I think the government metaphor is helpful here; if you President of the United States and you want something done, do you state some vague, broad goal like “Improve the economy”? No, you make a specific, actionable demand that allows you to enforce compliance, like “increase infrastructure spending by 24% over the next 5 years”. Even then it is possible to fail if you can’t push it through the legislature (in the metaphor, the “legislature” is your habits, instincts and other subconscious processes), but you’re much more likely to succeed if you have a detailed plan.

Another technique that helps is to visualize the benefits of succeeding and the costs of failing, and keep these in your mind. This counteracts the tendency for the costs of succeeding and the benefits of giving up to be more salient—losing 30 pounds sounds nice in theory, but that treadmill is so much work right now!

This salience effect has a lot to do with the fact that human beings are terrible at dealing with the future.

Rationally, we are supposed to use exponential discounting; each successive moment is supposed to be worth less to us than the previous by a fixed proportion, say 5% per year. This is actually a mathematical theorem; if you don’t discount this way, your decisions will be systematically irrational.

And yet… we don’t discount that way. Some behavioral economists argue that we use hyperbolic discounting, in which instead of discounting time by a fixed proportion, we use a different formula that drops off too quickly early on and not quickly enough later on.

But I am increasingly convinced that human beings don’t actually use discounting at all. We have a series of rough-and-ready heuristics for making future judgments, which can sort of act like discounting, but require far less computation than actually calculating a proper discount rate. (Recent empirical evidence seems to be tilting this direction.)

In any case, whatever we do is clearly not a proper rational discount rate. And this means that our behavior can be time-inconsistent; a choice that seems rational at one time can not seem rational at a later time. When we’re planning out our year and saying we will hit the treadmill more, it seems like a good idea; but when we actually get to the gym and feel our legs ache as we start running, we begin to regret our decision.

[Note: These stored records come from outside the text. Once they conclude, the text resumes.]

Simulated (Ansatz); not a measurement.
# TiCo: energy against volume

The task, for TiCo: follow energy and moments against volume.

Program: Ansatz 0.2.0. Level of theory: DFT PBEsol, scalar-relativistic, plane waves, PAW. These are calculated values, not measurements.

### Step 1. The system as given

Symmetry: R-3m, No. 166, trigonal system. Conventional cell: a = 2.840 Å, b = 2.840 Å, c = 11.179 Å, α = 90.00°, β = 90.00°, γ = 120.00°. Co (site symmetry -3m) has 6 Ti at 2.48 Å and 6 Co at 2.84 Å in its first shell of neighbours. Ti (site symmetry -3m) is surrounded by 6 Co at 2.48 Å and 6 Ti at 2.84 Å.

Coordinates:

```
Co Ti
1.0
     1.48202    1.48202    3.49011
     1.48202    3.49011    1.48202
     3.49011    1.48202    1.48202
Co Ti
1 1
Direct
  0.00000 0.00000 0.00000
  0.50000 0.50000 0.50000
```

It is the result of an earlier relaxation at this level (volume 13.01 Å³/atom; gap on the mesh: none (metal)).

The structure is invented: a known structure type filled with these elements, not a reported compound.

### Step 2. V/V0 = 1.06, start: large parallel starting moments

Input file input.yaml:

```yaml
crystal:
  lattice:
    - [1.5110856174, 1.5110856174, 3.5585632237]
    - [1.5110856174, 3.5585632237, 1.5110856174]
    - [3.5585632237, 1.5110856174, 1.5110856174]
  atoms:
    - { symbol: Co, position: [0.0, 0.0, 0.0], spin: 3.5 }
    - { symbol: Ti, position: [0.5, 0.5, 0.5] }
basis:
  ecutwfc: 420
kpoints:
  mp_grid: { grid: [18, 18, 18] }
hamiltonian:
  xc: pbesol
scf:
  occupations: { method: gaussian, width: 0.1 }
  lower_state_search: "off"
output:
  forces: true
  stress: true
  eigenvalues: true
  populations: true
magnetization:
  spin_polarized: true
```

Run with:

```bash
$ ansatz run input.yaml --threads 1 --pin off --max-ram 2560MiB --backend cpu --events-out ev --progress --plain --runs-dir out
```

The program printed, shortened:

The challenge, really, is determining which “version” of us is correct! A priori, we don’t actually know whether the view of our distant self contemplating the future or the view of our current self making the choice in the moment is the right one. Actually, when I frame it this way, it almost seems like the self that’s closer to the choice should have better information—and yet typically we think the exact opposite, that it is our past self making plans that really knows what’s best for us.

So where does that come from? Why do we think, at least in most cases, that the “me” which makes a plan a year in advance is the smart one, and the “me” that actually decides in the moment is untrustworthy.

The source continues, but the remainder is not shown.